Christoph Anton Mitterer wrote, on 26 Jan 2022:
>
> On Tue, 2022-01-25 at 09:25 +0000, Geoff Clare via austin-group-l at
> The Open Group wrote:
> > You are correct, and a common method of preserving trailing newlines
> > is to append a non-newline character and then strip it, e.g.:
> >
> > output=$(some_command && printf x)
> > output=${output%x}
>
> ... which is exactly where I was starting from.
>
> But it seems to be more tricky than simply that:
>
>
> Several sources[0] explain, that this alone may not work, namely when
> some_command outputs e.g. bytes that are an invalid character encoding
> in the current locale, but together with the 'x', they do in fact
> become valid and subsequently, stripping off the 'x' fails.
>
> A common example given is \x78 alone followed by \x88 in
> zh_HK.big5hkscs.
>
> The workaround given for that is to set LC_ALL=C after the sentinel was
> appended but before it's stripped off again,... and to restore the
> previous state of LC_ALL (old value / unset) afterwards.
>
>
>
> In [1] I was pointed to the fact that POSIX reqiures:
> - The encoded values associated with <period>, <slash>, <newline>, and
> <carriage-return> shall be invariant across all locales supported by
> the implementation.”
> => which means AFAIU, that these will have the same binary
> representation in any locale/encoding.
> - Likewise, the byte values used to encode <period>, <slash>,
> <newline>, and <carriage-return> shall not occur as part of any
> other character in any locale.”
> => which means AFAIU that it cannot happen, that a invalidly
> encoded character + the sentinel form together a valid character
> and thus the sentinel cannot be stripped of, as no partial byte
> sequence could be completed by these bytes/characters to a valid
> character in any locale/encoding.
> (see 6.1 Portable Character Set [1])
>
>
> So my first thought was, that with either . or / as sentinel value,
> none of the LC_* stuff would be necessary and it would be still
> guaranteed that it works as expected (in any conforming shell).
>
>
> However, that may have been crashed again by [2] respectively [3].
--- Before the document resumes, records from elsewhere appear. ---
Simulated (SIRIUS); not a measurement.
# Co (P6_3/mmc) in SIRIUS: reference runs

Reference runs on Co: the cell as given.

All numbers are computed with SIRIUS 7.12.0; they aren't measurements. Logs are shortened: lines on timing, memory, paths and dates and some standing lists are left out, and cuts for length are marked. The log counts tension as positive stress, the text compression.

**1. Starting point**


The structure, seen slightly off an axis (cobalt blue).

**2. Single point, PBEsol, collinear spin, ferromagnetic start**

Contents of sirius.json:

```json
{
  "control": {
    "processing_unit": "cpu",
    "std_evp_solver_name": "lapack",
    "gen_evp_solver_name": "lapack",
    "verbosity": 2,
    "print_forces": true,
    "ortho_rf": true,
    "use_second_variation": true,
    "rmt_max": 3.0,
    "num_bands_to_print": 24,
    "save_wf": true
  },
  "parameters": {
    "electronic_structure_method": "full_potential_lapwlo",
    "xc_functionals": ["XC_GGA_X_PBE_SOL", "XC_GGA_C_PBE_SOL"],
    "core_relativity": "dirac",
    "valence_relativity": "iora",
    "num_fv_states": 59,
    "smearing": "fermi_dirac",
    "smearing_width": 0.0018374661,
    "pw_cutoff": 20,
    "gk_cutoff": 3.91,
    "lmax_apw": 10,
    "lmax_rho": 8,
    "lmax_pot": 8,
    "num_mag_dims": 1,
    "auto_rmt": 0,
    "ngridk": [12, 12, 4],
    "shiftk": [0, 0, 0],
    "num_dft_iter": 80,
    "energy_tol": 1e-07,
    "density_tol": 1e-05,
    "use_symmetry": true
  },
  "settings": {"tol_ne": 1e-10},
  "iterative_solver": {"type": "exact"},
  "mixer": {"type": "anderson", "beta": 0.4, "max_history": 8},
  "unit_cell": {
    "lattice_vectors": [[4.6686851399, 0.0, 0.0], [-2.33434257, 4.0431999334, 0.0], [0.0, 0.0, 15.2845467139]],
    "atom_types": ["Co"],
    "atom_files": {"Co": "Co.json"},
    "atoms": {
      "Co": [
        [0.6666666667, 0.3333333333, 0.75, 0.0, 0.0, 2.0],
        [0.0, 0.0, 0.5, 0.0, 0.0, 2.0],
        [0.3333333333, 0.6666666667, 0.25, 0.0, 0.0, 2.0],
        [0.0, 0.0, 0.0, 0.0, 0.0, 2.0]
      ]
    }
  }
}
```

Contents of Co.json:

> Koichi Murase’s point seem to be that the following could happen:
> '<some invalid character encoding>.'
> with '.' being the sentinel value.
>
> While that sequence doesn't make up a valid character (because of
> POSIX' requirements) it may still cause the decoder of the encoding to
> fail stripping of the sentinel, e.g. if it simply stops working after
> the invalid encoding is encountered or whatever.
>
>
> So my questions would be:
>
> 1) What's the opinion on that from the POSIX side?
> Are locales/encodings required to still handle the above case
> gracefully?
> Or is the POSIX point of view, that one really has to do the LC_ALL
> trick to be 100% sure?
It seems to me that there are three cases to consider:
* The command's output is expected to contain byte sequences that
might not form valid characters.
In this case LC_ALL=C should be used during all handling of the
output.
* The command's output is expected to contain valid characters,
but could be truncated mid-character.
In this case, the encoding issue is only one small aspect of the
potential consequences of truncation. It is more important to
detect and handle any kind of truncation, not just the kind that
causes an encoding error.
* The command's output is expected to contain valid characters,
but the concern is that there could be corruption.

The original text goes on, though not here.